NSERC will serve as a solar energy research and test facility for the solar and renewable energy industry. It will include a solar PV research array for field testing new technologies under actual weather conditions in the Northeast, and offer the ability for companies and utilities to test new power inverter and utility-scale energy storage technologies.

The DOE has been actively promoting microgrids for several years. Notably, as part of a commitment to provide support to communities affected by Superstorm Sandy, DOE has partnered with the State of New Jersey, NJ Transit, and the New Jersey Board of Public Utilities to help develop a conceptual design of an advanced microgrid system. The NJ Transit system provides a critical transportation corridor and evacuation route for Manhattan, and Superstorm Sandy exposed the vulnerability of the transit system to power outages. 

The Energy Department and Sandia National Laboratories (SNL) will work with NJ Transit to design a dynamic microgrid to power the transit system between Newark and Jersey City and Hoboken along with critical stations and maintenance facilities. This project will make it easier to get the power back on after a major disaster. SNL has already designed advanced microgrids that are up and running at more than 20 military bases across the country using advanced smart grid technologies and integrating distributed energy resources like wind generation, photovoltaics, and storage. 

AEGIS

Another speaker at the workshop was former Brookhaven Lab Associate Director Gerald Stokes, now a visiting professor at Stony Brook. Stokes spoke about the Advanced Electric Grid Innovation and Support (AEGIS) Center, a proposed collaborative research facility serving the Northeast, specifically targeted at the emerging challenges facing the electric distribution system. The facility would be constructed to support missions involving research, training, post-event analysis, and the demonstration and testing of new technologies. The research could lead to greater grid resilience and reliability — including fast recovery and lower costs.
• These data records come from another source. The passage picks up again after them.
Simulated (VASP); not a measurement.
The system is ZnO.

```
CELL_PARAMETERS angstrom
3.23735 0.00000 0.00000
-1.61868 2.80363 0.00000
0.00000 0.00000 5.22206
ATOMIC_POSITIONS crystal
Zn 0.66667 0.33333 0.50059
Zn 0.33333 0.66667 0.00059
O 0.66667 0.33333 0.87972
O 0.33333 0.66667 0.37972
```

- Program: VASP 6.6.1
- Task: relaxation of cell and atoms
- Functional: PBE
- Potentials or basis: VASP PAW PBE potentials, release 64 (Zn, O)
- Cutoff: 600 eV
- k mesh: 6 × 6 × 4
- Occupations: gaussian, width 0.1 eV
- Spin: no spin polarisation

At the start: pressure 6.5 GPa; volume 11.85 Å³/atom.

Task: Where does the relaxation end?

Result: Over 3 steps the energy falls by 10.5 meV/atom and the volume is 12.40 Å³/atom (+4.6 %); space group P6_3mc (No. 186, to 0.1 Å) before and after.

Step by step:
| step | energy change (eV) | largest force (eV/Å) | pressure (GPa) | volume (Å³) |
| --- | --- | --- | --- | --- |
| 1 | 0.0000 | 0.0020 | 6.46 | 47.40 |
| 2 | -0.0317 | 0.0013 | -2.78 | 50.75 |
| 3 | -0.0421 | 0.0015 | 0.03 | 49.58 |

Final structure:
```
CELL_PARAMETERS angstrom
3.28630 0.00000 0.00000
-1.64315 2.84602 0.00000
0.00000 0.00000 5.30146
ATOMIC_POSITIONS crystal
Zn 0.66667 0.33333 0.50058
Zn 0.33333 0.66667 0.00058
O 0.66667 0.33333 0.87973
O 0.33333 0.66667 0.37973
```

“Over the past four years, Brookhaven Lab has spent a lot of time trying to develop a deeper understanding of the needs and circumstances of the distribution utilities of the Northeast,” Stokes said. “Working with various utilities and Robert Broadwater of Electrical Distribution and Design, Inc., who has been developing software for over 30 years and designed the Distribution Engineering Workstation for the Electric Power Research Institute, the staff concluded that the ‘intelligence’ in the smart grid is going to ultimately come from and be reflected in simulation,” Stokes said. 

The workshop also featured a presentation on the proposed Brookhaven Lab Northeast Emergency Management Academy. Richard Ohlsen of the Lab’s Nonproliferation and National Security Department said the Academy’s goal is to provide comprehensive and immersive training on emergency and incident management to individuals and teams. The Academy will train utility emergency managers, among others, on the incident management process used by government and communities. 

Students will qualify through the performance-based qualification system implemented for Incident Management Teams by the Federal Emergency Management Agency. The Academy is envisioned as a partnership between Brookhaven Lab and two small businesses: AlphaTrac, an emergency management firm, and A.W. Webber, a firm that specializes in incident management.  Brookhaven Lab will contribute its expertise in damage prediction tools, grid modeling and planning, exercise development, and facilitation and training.

Brookhaven Lab Smart Grid Manager Stephanie Hamilton said that the workshop was the best attended and most diverse so far. 

“We had more utilities and more national labs — Sandia, Fermi, Savannah River, Los Alamos and NREL — outside of Brookhaven coming here not only to talk but also to listen,“ Hamilton said. 

Looney, Ohlsen, and Hamilton agreed that a highlight of the workshop was a brainstorming session framed around Ton’s keynote address.  They plan to schedule more such sessions at the next workshop, scheduled for April 16-17, 2015. That date will coincide with the first training session at the Northeast Emergency Management Academy.